Torah Portion: Terumah
Book of Exodus
February 12, 2016
“And let them make Me a sanctuary that I may dwell among them (Exo. 25:8).” With this command, the Israelites begin their first major project as a community-the building of a portable sanctuary in the desert.
The Torah goes into great detail describing the architectural dimensions and the required building materials for the sanctuary. The ark is to be made of acacia wood and “Overlaid with pure gold-inside and out (Exo. 25:11).” Regardless of whether anyone ever sees the inside of the ark, it must still be fitted with “pure gold.”

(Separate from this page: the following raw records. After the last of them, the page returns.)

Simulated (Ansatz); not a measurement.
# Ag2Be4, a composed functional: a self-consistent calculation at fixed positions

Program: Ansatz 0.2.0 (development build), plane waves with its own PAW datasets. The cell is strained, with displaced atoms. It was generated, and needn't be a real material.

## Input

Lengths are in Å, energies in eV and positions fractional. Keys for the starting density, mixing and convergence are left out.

This verse has been interpreted in many ways. One explanation found in the Talmud (Tractate Yoma) compares the ark to a scholar. “Any scholar who is not the same kind of person in private as in public is not a true scholar.”
Another book of the Talmud reports a power struggle between two great rabbinic leaders-Rabban Gamliel and Rabbi Eleazer ben Azariah-for control of a Jewish academy. Rabbi Eleazer ben Azariah wins out and Rabban Gamliel is deposed as leader of the Jewish community and head of the academy. It is reported that they immediately removed the guard who stood at the academy door and gave permission to all the students to enter the House of Study. Previously, Rabban Gamliel had limited attendance to those who were deemed “pure inside and out.” The Talmud notes that when the doors were opened to all, additional benches had to be brought in.
Rabban Gamliel, upon seeing this, became depressed. Why? According to the 19th century European scholar known as the “Gerrer Rebbe”, Rabban Gamliel had tried to allow only perfect students in. He thought he was protecting the quality of the school. When hundreds of new students joined the school he saw something amazing happening. By spending time in the Academy, learning and growing, these students in fact became “pure inside and out,” something that might not have occurred had they not been given the chance.
The “sanctuary of God” is not limited to the few, but open to all. Interpreting the “sanctuary of God” as a metaphor for this world, the story teaches that no one should be excluded because of race, color, creed, or sexual orientation. The “purity” and “holiness” of humankind is not judged on the basis of perceived “outer purity,” nor, for that matter, on the basis of assumed “inner purity.” We all stand before God in his/her sanctuary, with the potential for purity, holiness, and goodness “inside and out.”